City of Five Seas

Article expired Published 29 Sep 2010 Last modified 03 Sep 2015
2 min read
This content has been archived on 03 Sep 2015, reason: Content not regularly updated
Nizhny Novgorod has a population of 1.3 million and is one of Russia’s most important industrial cities. Its process manufacturing plants are heavily reliant on water, supplied from the Volga River and one of its tributaries, the Oka. The region’s drinking water also comes from the Upper Volga Basin.

The water quantity over the past years has considerably decreased.

Gnidin Konstantin Sergeevich, Head of Upper Volga Basin Department of Federal Agency of Water Resources

During the past few decades the amount of water in the Volga Basin has gone from one extreme to the other. In the spring of 1979, 1994, 2006 and 2006, the river overflowed its banks, flooding hundreds of private houses.

Yet in the ‘low-flow’ months, water levels drop significantly, as shown by the number of new islands that have appeared and gutter-like rivulets instead of streams. The levels have sunk so low that the drinking water for local villages has at times been unsafe.

Shallower rivers also mean that there is less water available for process manufacturing, and that even the larger rivers like the Oka, Vetluga, and Sura are not deep enough for large freight and passenger vessels to pass along during the low flow months.

Intensive flooding, shallower rivers, increasingly frequent high winds and heavy snow and rainfall in the Upper Volga area, are all signs of climate change.

In the past, it was possible to forecast water levels more precisely, but in recent years constant adjustments have had to be made to ensure that the reservoirs are at the right level to provide sufficient supplies of water to industry, and enough good quality drinking water for local communities.

"It’s extremely important that all Russian regions as well as worldwide develop a number of scenarios for future developments." Alexander Ivanov, Assistant Professor, The Nizhny Novgorod State University of Architecture and Civil Engineering. 

New research and technology are needed to create a coordinated picture of what is happen-ing in the rivers across the region. For example, advanced automated stations are already being piloted to collect and process data that will help to forecast extreme events throughout the Upper Volga Basin.

A number of other solutions are being looked into, including the construction of a barrage-type spillway on the outskirts of the city, although residents’ opinions are divided as to whether or not to proceed with such a project.
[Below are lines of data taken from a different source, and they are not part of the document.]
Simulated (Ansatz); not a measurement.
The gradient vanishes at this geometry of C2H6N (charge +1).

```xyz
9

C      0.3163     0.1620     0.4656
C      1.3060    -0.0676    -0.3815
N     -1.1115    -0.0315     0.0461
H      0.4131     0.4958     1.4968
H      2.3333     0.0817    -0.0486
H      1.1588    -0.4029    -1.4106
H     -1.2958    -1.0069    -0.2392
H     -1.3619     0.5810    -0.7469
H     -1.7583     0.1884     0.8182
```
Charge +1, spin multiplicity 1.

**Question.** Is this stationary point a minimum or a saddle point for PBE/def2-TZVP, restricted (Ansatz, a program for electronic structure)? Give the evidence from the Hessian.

Unfortunately, the region is suffering from a number of other economic problems, so reducing the risks of flooding and drought associated with climate change is often viewed as a lower priority often dependent on the availability of funds. However, given the changes al-ready occurring to such a fundamental resource as access to freshwater, tackling climate change is likely to end up being the highest priority for this region.